In April 2022, Tennessee State House member John Mark Windle, who had been elected as a Democrat continuously starting in 1990, filed for re-election as an independent candidate. No Democrat filed to run against him. He is a former Majority Leader of the House. See this story.
On June 6, Perry Johnson, a Republican gubernatorial candidate in Michigan, filed a federal lawsuit seeking to be put back on the August 2 primary ballot. Johnson v Michigan Board of State Canvassers, e.d., 2:22cv-11232. The issue is whether the state used due process when it invalidated his petition. He needed 15,000 signatures and he submitted 23,193. But the state determined that many of his petitioners committed fraud, and invalidated all of the signatures collected by those individuals, without checking each signature. Thanks to Thomas Jones for this news. Here is the Complaint.
The case is assigned to U.S. District Court Judge Mark A. Goldsmith.

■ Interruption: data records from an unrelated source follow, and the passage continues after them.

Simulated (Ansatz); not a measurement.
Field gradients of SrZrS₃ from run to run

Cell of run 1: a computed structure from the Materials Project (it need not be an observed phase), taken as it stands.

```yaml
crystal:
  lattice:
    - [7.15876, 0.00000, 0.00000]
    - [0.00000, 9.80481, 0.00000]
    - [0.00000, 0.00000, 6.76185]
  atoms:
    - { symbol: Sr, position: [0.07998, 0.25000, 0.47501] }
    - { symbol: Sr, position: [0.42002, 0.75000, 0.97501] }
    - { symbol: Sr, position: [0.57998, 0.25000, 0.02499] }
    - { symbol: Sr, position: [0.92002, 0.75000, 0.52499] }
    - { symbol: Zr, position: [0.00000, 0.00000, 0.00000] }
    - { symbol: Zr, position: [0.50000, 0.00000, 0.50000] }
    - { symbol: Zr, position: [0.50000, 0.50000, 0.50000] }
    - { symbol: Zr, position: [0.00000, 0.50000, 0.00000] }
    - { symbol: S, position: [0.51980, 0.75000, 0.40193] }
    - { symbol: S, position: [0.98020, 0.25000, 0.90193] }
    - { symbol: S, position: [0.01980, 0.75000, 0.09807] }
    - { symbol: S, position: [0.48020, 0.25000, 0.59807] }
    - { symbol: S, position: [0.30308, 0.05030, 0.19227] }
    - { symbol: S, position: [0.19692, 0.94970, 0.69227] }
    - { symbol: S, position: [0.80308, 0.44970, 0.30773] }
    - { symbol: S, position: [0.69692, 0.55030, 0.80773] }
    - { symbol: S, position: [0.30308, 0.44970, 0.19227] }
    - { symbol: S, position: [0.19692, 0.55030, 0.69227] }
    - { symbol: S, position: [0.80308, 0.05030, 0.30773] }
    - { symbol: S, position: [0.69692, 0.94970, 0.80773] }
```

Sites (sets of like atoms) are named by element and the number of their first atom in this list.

On May 31, David Gill filed his opening brief in the Seventh Circuit in Gill v Scholz, 22-1653. This is the case that challenges the Illinois 5% petition requirement for independent candidates, and the nominees of unqualified parties, for U.S. House. This is the oldest pending ballot access case in the nation.
According to this story, the Wisconsin Democratic Party has filed a challenge to the primary ballot access of Tim Michels, a leading Republican candidate for Wisconsin Governor. Candidates for statewide office in Wisconsin need 2,000 signatures to get on a primary ballot. The challenge says he didn’t list his address properly.
A similar problem kept the Green Party off the presidential ballot in Wisconsin in 2020.
The 2022 Wisconsin primaries are in August. Three other Republicans are also running in the primary for Governor. Thanks to Michael Drucker for this news.
This news story describes the phenomenon of insincere candidates running in the open primary of the Grassroots Legalize Cannabis Party. The story would be better if it mentioned the alternative idea of letting small ballot-qualified parties nominate by convention, which is policy in 17 states.
On May 29, at the close of the Libertarian Party’s national convention in Sparks, Nevada, newly-elected chair Angela McArdle announced that she is pregnant for the first time.
There have been pregnant governors, and pregnant members of Congress, but this is probably the first such event for the chair of a nationally-organized political party, at least a party that had as many as 1,000 attendees present.